Stuff makes a big difference — especially when you are selling a home or trying to move into a new one. As my close friends know, I have a lot of stuff in my garage. It’s not a maze of Rubbermaid storage containers stacked precariously to the ceiling with holiday decorations and the family’s least important material possessions, but a curated collection of keepsakes, family heirlooms, local history, humorous oddities, and pop cultural ephemera.
Laid out with ambient lighting and 1960s office furniture, we call it The Museum of Material Culture. Sure, we’re one of those families that never parks in the garage, but we’re in good company.
Increasingly, the great American garage no longer keeps just cars. The garage has grown to new roles, a multifaceted space with new possibilities. A place where friends gather to watch the big game or play pool. A stage for a new rock band. A detached pool house cabana or Pinterest-inspired outdoor dining paradise. An artist’s studio. In newer neighborhoods without front porches, the attached garage fills in for the classic covered porch, where folks roll up the door, sit in lawn chairs instead of porch swings, and wave at neighbors passing by.
Our garage is a collection of collections. My penchant for collecting began in 1992 with Mountain Dew cans, while my wife Amanda started with Coca-Cola and has an impressive Duran Duran display. As time goes on, we’ve added some cherished old tools of my grandfathers: metal working tools from my grandfather who built P-47s and Victorian-era tools able to raise a mortise and tenon barn in 1890s fashion.
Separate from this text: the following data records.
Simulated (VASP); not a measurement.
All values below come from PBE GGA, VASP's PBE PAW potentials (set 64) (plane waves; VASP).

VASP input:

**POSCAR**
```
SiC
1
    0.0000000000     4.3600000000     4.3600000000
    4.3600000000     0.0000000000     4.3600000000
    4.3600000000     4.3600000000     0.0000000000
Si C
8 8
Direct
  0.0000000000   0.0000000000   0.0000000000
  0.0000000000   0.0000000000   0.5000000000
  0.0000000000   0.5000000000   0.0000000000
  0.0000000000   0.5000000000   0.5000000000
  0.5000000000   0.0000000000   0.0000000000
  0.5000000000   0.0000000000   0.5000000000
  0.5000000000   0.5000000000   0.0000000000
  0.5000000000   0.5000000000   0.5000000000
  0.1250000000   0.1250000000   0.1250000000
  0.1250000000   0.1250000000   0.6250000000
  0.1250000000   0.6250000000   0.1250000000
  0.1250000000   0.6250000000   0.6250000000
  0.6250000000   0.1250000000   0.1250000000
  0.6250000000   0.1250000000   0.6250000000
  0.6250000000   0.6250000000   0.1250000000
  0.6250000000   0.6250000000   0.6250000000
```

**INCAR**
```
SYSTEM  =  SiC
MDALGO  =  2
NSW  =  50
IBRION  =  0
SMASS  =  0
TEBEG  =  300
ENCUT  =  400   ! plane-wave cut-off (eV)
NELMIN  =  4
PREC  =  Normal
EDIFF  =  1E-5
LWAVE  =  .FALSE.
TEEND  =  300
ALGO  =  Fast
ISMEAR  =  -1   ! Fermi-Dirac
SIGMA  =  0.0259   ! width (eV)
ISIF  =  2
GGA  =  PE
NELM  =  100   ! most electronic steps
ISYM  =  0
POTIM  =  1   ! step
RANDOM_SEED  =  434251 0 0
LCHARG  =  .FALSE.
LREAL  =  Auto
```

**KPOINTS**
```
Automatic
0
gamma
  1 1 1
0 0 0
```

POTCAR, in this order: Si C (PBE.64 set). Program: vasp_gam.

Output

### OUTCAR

Whether it’s Evansville items of local interest including two Servel gas refrigerators and a collection of Whirpool annual reports and employee magazines; Herman Miller chairs; an Atari 2600; 1970s hair dryer chairs; a library of National Geographics; or a 1960s Popular Mechanics handyman encyclopedia set (complete with instructions for back yard contraptions that would send a parent to jail today for endangering children), our collection connects us both to loved ones who have gone on and to times that too have passed.
Among my most prized possessions are a series of framed items I retrieved from a dumpster in Indianapolis: a 1941 countedcross-stich Last Supper, a late 1800s print of the 100 most popular depictions of Jesus, and a massive 1895 print of Abraham Lincoln. Lincoln got to stay in the house.
At the root of it all is the question “Why do we collect?” At The Museum of Material Culture, it is an extension of what I do every day in my real estate world: making connections, and telling the story. In our garage, and as in all great collections of collections, there are many stories to be told that — if told well — can connect us to the past, to the present, and to a broader world.